"On your record deck, you played the sound of the middle passage, the blackest sound. You wanted the suffering you didn’t have, the authority you thought it would bring...Then came the terror when the real darkness first seeped through the walls of your bedroom, the walls designed to keep you safe and dreaming. And finally your rising sense of shame when you admitted to yourself that you were relieved the walls were there. The shame of knowing that you would do nothing, that you would allow it all to carry on."
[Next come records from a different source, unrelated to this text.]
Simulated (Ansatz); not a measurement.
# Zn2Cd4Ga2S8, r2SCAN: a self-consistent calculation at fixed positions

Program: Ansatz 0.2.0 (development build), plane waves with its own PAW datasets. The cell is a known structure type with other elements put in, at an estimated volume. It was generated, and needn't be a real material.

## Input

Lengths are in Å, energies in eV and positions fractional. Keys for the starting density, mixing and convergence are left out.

White Tears by Hari Kunzru is a strange, challenging, compelling book. I almost returned it to the library after the first 50 pages because it seemed to be yet another book about socially-dysfunctional, weirdly-obsessive white guys. The writing and the development of the plot kept me going. That's the author's gift, I guess: to compel me to read a book I think doesn't interest me that actually ends up interesting me. In the end, the white guys are just the vehicle, the cheval, for a story about lost blues musicians, the danger of obsession, futile white guilt, mass incarceration, cultural appropriation, and the powerlessness of being outside of the ruling oligarchy that is America.
Reading it made me feel a little crazy: obsessive and guilty and miserable about both our past and our present. I wonder if people who didn't grow up in the south surrounded by blatant racism and hyper-aware of their own ancestors' roles feel the same kind of pervasive guilt about the past that I feel when confronted with these truths. It feels horrifying and crippling, and I don't know what to do about it. Where does the guilt of the ancestors end and my own guilt begin? For I also am relieved that the walls are there for me, and I too am riding the easy waves instead of fighting the current.
This book was well-written with many deep, affecting themes woven into a short narrative, and the plot will keep you guessing until the end. Honestly, I'm still not 100% sure what actually happened and what didn't. It's definitely not a feel-good book, so if you're looking for that, look elsewhere, but in my opinion, it's worth reading, studying, absorbing. This post feels unfinished because I feel like this book is not finished with me yet.